Steven Slon: We are swimming against the current and we’re proud to do it because we feel this is where a really good magazine is. It’s like the personality of a human, there’s an arrangement of interests, people aren’t just tennis players or skiers or cycling enthusiasts, or just interested in politics or just interested in cooking. We have recipes, we have sports, we talk about gambling in the next issue. 

Our readers like it. Granted, we’re swimming against the tide, but we hear from our readers that they’re very satisfied. Our renewal rates are historically high for magazines.  And we’re happy. As an editor, certainly I’m happy to be producing a magazine where you get to talk about lots of different things. I have a short attention span, I want to hear about this and a little bit of that, and I think our readers do too.

Samir Husni: The Saturday Evening Post has died and come back several times over these 200 years of existence. And really, the major salvation for the magazine came in the 1960s when all three biggies, Life, Look and The Saturday Evening Post were facing their demise, but someone came to the rescue and bought The Post along with its archives. Can you talk a little bit about why Beurt SerVaas thought it was worth saving?

Steven Slon: To begin with Beurt SerVaas, who ultimately purchased the magazine, was an international businessman with many operations around the world. He had factories in Poland, for example. And he was known as a turnaround guy. He was brought in to help with the breakup of The Saturday Evening Post when it went bankrupt. 

The Saturday Evening Post December 30, 1899

The story of why it went into bankruptcy is rather involved, but I’ll just briefly say that in the early 1960s The Post actually hit its highest circulation numbers, it was over six million. And in some regards, it became top-heavy, and it was very expensive to produce that many copies. And when small details go wrong, the whole thing began to collapse. They started buying timberland to control the paper and the value of the land went down and then they tried cutting circulation, limiting it to the higher income zip codes. And that turned off a lot of readers because it’s a magazine for average folks, it was never a New Yorker, a high-brow magazine, it was a magazine for middle-grounders, regular people. There was an author in The Post who found out after receiving his check for his article that they were taking him off their subscription list. Sorry. (Laughs) 

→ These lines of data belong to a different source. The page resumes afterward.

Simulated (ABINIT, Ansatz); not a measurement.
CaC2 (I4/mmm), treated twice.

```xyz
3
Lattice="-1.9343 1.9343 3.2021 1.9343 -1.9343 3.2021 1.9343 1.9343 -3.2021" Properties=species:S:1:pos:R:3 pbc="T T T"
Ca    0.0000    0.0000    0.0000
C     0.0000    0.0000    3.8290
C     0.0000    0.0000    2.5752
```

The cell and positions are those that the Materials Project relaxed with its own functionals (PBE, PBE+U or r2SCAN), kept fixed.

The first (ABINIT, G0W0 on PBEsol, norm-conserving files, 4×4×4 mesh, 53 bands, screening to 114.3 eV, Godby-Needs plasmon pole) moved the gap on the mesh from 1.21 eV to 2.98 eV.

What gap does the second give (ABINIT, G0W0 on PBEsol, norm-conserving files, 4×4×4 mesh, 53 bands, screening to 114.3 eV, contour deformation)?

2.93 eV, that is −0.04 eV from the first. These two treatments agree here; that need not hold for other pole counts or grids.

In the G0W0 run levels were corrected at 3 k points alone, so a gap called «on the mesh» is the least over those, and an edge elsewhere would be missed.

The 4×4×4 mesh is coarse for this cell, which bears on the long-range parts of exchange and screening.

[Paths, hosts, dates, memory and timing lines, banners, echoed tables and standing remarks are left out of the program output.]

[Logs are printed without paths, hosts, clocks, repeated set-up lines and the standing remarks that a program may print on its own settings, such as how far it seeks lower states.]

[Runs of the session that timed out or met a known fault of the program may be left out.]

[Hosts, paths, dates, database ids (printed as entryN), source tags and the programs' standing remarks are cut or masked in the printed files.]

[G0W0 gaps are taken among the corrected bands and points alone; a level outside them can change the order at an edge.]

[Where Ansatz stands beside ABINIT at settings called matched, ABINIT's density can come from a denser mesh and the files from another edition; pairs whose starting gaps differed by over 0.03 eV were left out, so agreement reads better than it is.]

In any case, Beurt SerVaas was brought in to help break up The Saturday Evening Post. And in doing so, he saw value, not so much in The Post, but in the children’s magazines, Jack and Jill and Child Life. And at the time these were circulated through schools and were very profitable. And he thought that would be of some value to him, so he wanted to preserve that. So in the process he shipped all of the equipment and materials, what was left of The Post, out to Indianapolis. 

But in doing so there were several Rockwell canvasses lying around the office. In those days, they were considered to have no value, even Rockwell didn’t value them. He had gotten paid for them and in some cases he gave them away like to the local Boy Scouts for an auction. One of his canvasses went at auction for 50 cents in the ‘50s or ‘60s. And he called SerVaas and said that he’d like to come down and pick up his paintings. 

So, he came down in his old station wagon, drove down by himself and threw his paintings in the back, just tossed them in. Rockwell told SerVaas that he was glad he was taking over the company and hoped he could revive the publication. SerVaas told him sure, he could maybe do that, but he said it sort of noncommittally. 

Then later, Norman Rockwell was on The Today Show and he was asked about what was going to happen to The Saturday Evening Post, because as you and I know this was such a big publication, it was as if a network TV station had gone out of business. Rockwell then said that he’d met the new owner of the company and that he was going to relaunch The Saturday Evening Post. He mentioned that they were in Indianapolis and they received bushels of mail from people across the country wanting to know when they could get the magazine. 

So Beurt SerVaas said to his wife Cory, I guess we’re launching this magazine. (Laughs) And you’re going to be the editor. So, his wife Cory, who was an M.D. and not someone in the publishing business became the facto editor of the magazine and it went on from there. And it was very heavily focused on health reporting in those years, but otherwise they kept a lot of the traditions alive. 

The Saturday Evening Post May 30, 1916 (First Norman Rockwell cover)

Samir Husni: You have a rich archive with 200 years of magazines, and the last time I visited The Post they were digitizing everything. What do you think the legacy of The Saturday Evening Post is today?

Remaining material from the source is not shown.